Our food habits were typically Anglo-Indian. Breakfast was normally a bowl of porridge, toast with butter, jam and eggs. Sundays saw sausages, bacon or ham on the table. Lunch was a typical Anglo-Indian meal consisting of steamed rice, beef curry with vegetables, ‘pepper water,’ and a vegetable side-dish. Dinner was always dinner rolls with a meat dish; it was an unwritten rule that no one ate rice at dinnertime. We ate beef or mutton every day, fish invariably on Wednesdays and Fridays, and either Pork, Chicken or Duck on Sundays.

 

quote1(1)  My mum made asimple and delicious dessert, Bread and Butter Pudding, practically every Sunday. She followed an old handwritten recipe that was handed down to her from her grandmother. It was real comfort food; on a cold rainy night, I still feel nostalgic for my mum’s warm Bread Pudding. quote2(1)

My mum was an exceptional cook; even simple dishes tasted delicious when she cooked them. She was versatile and imaginative in the kitchen. She would improvise and turn out the most delicious curries with whatever ingredients were on hand. Our Ayah would grind the masalas for the curry on the grinding stone; in those days everything was prepared fresh and from scratch. Ready-made curry powders were unheard of. And since we had no gas or kerosene stoves back then, every dish was cooked over a wood-fired stove, which only added to the wonderful taste!

Lunch on the weekends were special. Saturday lunch was invariably Mince Ball Curry, Saffron-Coconut Rice and Devil Chutney. On Saturdays, we only had half-days at school, so we were back home by 12.30 pm, ravenously hungry and we’d be assailed by the delicious aromas of mum’s cooking even before we reached our gate.

 

Cauliflower Foogath

The mince for the Ball Curry, had to be just right. The meat was brought fresh from the Butcher Shop, cut into pieces, washed and then minced at home. Like every Anglo-Indian family, we had our own meat-mincing machine, which was fixed to the kitchen table. The freshly ground meat from the machine was then mixed with the required ingredients, shaped into even balls, then slowly dropped into the boiling gravy and left to simmer in a rich coriander and coconut sauce. The curry was famously known as ‘bad-word curry.’ The word ‘ball’ was considered a bad word in those days, and family elders wouldn’t dare utter it for fear of committing a sin.
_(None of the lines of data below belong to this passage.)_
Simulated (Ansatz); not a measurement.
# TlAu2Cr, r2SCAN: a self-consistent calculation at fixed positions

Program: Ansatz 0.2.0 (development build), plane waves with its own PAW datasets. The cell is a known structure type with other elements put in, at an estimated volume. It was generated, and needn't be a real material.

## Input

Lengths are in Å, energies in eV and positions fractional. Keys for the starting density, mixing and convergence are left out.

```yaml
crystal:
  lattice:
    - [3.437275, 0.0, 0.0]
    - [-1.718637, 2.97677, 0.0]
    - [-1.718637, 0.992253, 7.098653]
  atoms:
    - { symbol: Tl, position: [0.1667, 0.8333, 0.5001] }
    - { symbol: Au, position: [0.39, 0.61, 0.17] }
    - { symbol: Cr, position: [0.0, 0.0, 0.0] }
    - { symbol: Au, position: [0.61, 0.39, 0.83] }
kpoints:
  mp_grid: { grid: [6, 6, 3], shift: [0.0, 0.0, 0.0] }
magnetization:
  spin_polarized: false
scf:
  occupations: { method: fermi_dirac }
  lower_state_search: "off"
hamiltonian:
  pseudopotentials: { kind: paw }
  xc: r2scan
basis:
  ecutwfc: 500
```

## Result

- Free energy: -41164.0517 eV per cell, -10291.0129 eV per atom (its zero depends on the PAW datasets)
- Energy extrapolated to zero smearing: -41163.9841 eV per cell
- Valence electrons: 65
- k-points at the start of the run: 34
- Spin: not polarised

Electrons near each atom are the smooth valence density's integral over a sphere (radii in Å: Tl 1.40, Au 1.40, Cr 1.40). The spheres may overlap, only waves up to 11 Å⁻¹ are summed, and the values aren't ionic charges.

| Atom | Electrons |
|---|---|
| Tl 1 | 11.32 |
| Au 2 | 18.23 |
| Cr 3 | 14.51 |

The Saffron or Yellow Coconut Rice was always prepared with freshly squeezed coconut milk and butter. Like the meat mincer, the coconut scraper was another important appendage of the Anglo-Indian kitchen, fixed firmly to the other side of the kitchen worktable. Sometimes, two fresh coconuts would be broken and grated for the Coconut Rice. The grated coconut had to be soaked in hot water and the thick milk extracted. For every cup of rice, twice the quantity of coconut milk was added – a little more would make the rice ‘pish pash’ or over-cooked, and a little less would leave the rice under-cooked. The raw rice and coconut milk would then be simmered with ghee or butter, saffron, bay leaves and a few whole spices of cinnamon, cardamom and cloves till the rice was cooked perfectly.

 

A recipe book from the early 20th Century, handed down to Bridget from her mother.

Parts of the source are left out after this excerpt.